Following a reformulation of the Grand Bargain priorities and structure (the Grand Bargain 2.0 framework) in 2020 and 2021, 2022 saw a consolidation of action at the political level, which resulted in concrete and measurable progress in key areas.
In regard to the two Enabling Priorities, multi-year funding increased for multilateral aid organisations, and there were increased investments in supporting and empowering local actors. There was important progress in other areas of the Grand Bargain too, with collective successes including an agreement on a model for coordination of cash and voucher assistance and a revised framework for joint intersectoral needs analysis. Many signatories continued to embed the original framework in institutional ways of working, indicating its ongoing relevance and their continued commitment to the fundamental changes in policy and practice that it set out. These achievements challenge some of the negative narrative that has grown up around the Grand Bargain in recent years and reinforces its value at a critical juncture, as the latest framework period concludes and signatories reflect on the Facilitation Group’s proposal for the future of this multilateral mechanism.

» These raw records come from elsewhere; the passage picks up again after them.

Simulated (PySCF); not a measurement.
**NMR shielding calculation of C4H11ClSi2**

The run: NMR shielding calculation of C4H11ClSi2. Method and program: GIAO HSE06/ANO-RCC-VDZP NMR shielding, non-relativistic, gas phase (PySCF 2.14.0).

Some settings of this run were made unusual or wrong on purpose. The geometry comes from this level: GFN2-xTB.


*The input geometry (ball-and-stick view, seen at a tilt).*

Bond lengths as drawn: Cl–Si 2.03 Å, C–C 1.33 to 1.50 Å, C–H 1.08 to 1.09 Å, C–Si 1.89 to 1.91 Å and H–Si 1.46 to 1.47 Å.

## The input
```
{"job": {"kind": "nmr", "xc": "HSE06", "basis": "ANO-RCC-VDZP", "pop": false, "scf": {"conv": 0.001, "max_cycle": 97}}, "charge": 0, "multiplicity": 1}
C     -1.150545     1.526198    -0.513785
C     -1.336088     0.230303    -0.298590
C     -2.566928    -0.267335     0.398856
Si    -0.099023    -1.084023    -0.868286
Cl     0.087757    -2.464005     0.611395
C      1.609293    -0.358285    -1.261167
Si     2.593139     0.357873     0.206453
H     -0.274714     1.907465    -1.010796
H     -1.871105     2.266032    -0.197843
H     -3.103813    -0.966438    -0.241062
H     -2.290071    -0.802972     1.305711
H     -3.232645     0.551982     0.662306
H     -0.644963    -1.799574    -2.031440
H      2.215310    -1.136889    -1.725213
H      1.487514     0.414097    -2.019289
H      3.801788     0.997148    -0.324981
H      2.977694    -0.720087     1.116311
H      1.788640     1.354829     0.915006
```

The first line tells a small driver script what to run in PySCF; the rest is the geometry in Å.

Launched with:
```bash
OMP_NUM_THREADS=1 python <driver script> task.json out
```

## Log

Despite this progress, the potential of the Grand Bargain to address the political barriers to change in other areas is still to be realised, with, for example, as yet no substantive shift towards a demand, rather than a supply, driven humanitarian response and no concrete increase in funding provided directly to local actors. Signatories will need to further refine their focus and approach if this mechanism is to help them realise the transformation of the international humanitarian system that the authors of the Grand Bargain originally envisaged.